Any experiences with gridfs limits ?

266 views
Skip to first unread message

Manu

unread,
Dec 17, 2010, 6:36:35 AM12/17/10
to mongodb-user, man...@miwim.fr
Hi everyone,

Well, we (the company were i work) are actually using mongodb for
several purposes... and feel very happy with it. One if these purposes
is using mongodb as cdn storage for product images on a Dual intel
xeon 2.6ghz box, with 12gb ram. A single php script queries the grid
(actually containing more than 400 000 documents) in order to deliver
through apache the stored image.
If the image isn't available in the grid, the php script connects to
another db, finds the original url, and does all the proccessing stuff
in order to finally store the processed image into the grid.

All this works fine... It only lags a little bit when heavy writes and
image processing are done on the server. My question now: Does anyone
have similar experiences with this kind of gridfs usage ? We are
planning to move another project which will need to store about 12
millions images on a grid. Will this be technically possible with only
one machine... or will this involve sharding ?

Manu

Eliot Horowitz

unread,
Dec 17, 2010, 10:10:22 AM12/17/10
to mongod...@googlegroups.com
Some questions:
- what is the average image size?
- how many queries/second do you need to handle?

> --
> You received this message because you are subscribed to the Google Groups "mongodb-user" group.
> To post to this group, send email to mongod...@googlegroups.com.
> To unsubscribe from this group, send email to mongodb-user...@googlegroups.com.
> For more options, visit this group at http://groups.google.com/group/mongodb-user?hl=en.
>
>

Maciej Dziardziel

unread,
Dec 17, 2010, 6:46:07 PM12/17/10
to mongodb-user
Important questions:

1. What is the size of working set (set of images that should be kept
in ram) comparing to ram?
If it smaller then your ram that might be an issue that limits speed
of serving files.

2. Combining apache and php might be a limitating factor. Take a look
at nginx and nginx-gridfs module.
That way you could achieve more reqs/s by using more efficient
webserver and eliminating php.

--
Maciej Dziardziel

Manu

unread,
Dec 19, 2010, 5:30:16 AM12/19/10
to mongodb-user
Elliot, Maciej, thanks for your support.

The average image size is very variable, but never exceeds 300kb
(images are stored in different sizes, 500px square ratio maximum).
The box should serve around 30/40 req/s at peak... (so arround 80-120
queries/s for mongodb).

Maciej, i've looked at nginx and it's gridfs module. It looks very
fast and promising... but does not include php (we need this to do the
image processing stuff... just once).

About the working set size... i really don't know. Images are randomly
called by visitors (arround 40k per day). Speed isn't the main factor.
It's okay if the image is served in 500ms.

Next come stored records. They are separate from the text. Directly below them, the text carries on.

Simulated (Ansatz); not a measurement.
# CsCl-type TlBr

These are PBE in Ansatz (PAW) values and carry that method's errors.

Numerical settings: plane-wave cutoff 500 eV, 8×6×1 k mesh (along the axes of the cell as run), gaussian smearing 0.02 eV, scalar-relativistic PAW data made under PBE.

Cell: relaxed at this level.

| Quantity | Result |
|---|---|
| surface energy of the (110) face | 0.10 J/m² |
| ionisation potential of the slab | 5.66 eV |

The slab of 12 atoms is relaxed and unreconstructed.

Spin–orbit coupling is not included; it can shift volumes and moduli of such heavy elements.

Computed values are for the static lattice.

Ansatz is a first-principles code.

I've made some calculations... the grid should potentialy store
arround 1.5 - 2TB files.

More informations: We use this system for one of our price-comparing
website. We analyze a bunch of different catalogs in order to extract
product titles, descriptions, prices... and image urls (each product
has an image).

The old way : once a catalog is processed, another script downloads
and resizes product images. The images are stored as files in folders
(path is created through a simple algorithm, and corresponds to a
given product id). The processing part (download-resize-store) is long
and painfull... Some catalogs contains more than 200k products. File
deletion and update is also painfull, you need a script, the product
db, the algorithm in order to get the product id. This is actually
used on a price-comparing site (12 million products, 1.1 Tb images).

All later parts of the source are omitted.